The Turkish lira slumped today after the nation’s central bank surprised and disappointed market participants, refraining from increasing interest rates.
The Central Bank of the Republic of Turkey maintained its policy rate unchanged at 17.75% and said in the statement:
Recently released data indicate a more significant rebalancing trend in the economic activity. External demand maintains its strength, while signs of decelaration in domestic demand become more visible.
The announcement shocked experts, who were expecting the central bank to raise the rate by at least a percentage point to support the tumbling currency and to battle rapidly accelerating inflation, the same as it did at the emergency meeting last month. Annual consumer inflation climbed to 15.4% in June — the highest rate in 15 years and more than triple the central bank’s target. The lira has lost almost quarter of its value this year.

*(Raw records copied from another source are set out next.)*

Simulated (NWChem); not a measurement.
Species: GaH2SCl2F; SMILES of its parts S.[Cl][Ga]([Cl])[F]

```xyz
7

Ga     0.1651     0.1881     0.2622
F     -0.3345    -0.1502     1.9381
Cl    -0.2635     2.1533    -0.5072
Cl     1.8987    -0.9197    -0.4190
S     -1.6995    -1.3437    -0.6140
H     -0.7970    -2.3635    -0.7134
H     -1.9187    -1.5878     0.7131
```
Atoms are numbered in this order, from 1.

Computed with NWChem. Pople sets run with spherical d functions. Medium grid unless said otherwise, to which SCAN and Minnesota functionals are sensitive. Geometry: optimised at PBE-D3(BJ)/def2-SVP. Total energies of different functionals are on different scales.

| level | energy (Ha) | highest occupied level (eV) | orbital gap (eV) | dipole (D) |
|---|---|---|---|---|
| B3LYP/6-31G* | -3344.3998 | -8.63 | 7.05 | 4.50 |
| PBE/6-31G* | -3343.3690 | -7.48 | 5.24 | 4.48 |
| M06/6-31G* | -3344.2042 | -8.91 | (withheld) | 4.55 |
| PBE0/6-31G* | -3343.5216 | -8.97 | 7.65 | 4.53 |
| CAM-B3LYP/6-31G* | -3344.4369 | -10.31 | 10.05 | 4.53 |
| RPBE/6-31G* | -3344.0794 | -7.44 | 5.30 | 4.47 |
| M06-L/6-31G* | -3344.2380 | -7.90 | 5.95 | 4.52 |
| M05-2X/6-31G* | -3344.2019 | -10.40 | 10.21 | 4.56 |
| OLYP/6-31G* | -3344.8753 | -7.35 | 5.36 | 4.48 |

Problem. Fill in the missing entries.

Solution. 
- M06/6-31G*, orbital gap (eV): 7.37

The surprise decision raised the question of central bank’s independence. The newly re-elected President Recep Tayyip Erdogan is known for his dislike of high interest rates and belief that they cause inflation, not weaken it. The refusal of the central bank to continue monetary tightening led to speculations that the President has too much influence on its decisions, preventing the bank from addressing country’s economic issues in an appropriate manner.
USD/TRY jumped from 4.7350 to 4.8810 as of 18:40 GMT today, touching the daily high of 4.9373 intraday. EUR/TRY rallied from 5.5381 to 5.7077, and its daily high was at 5.7814.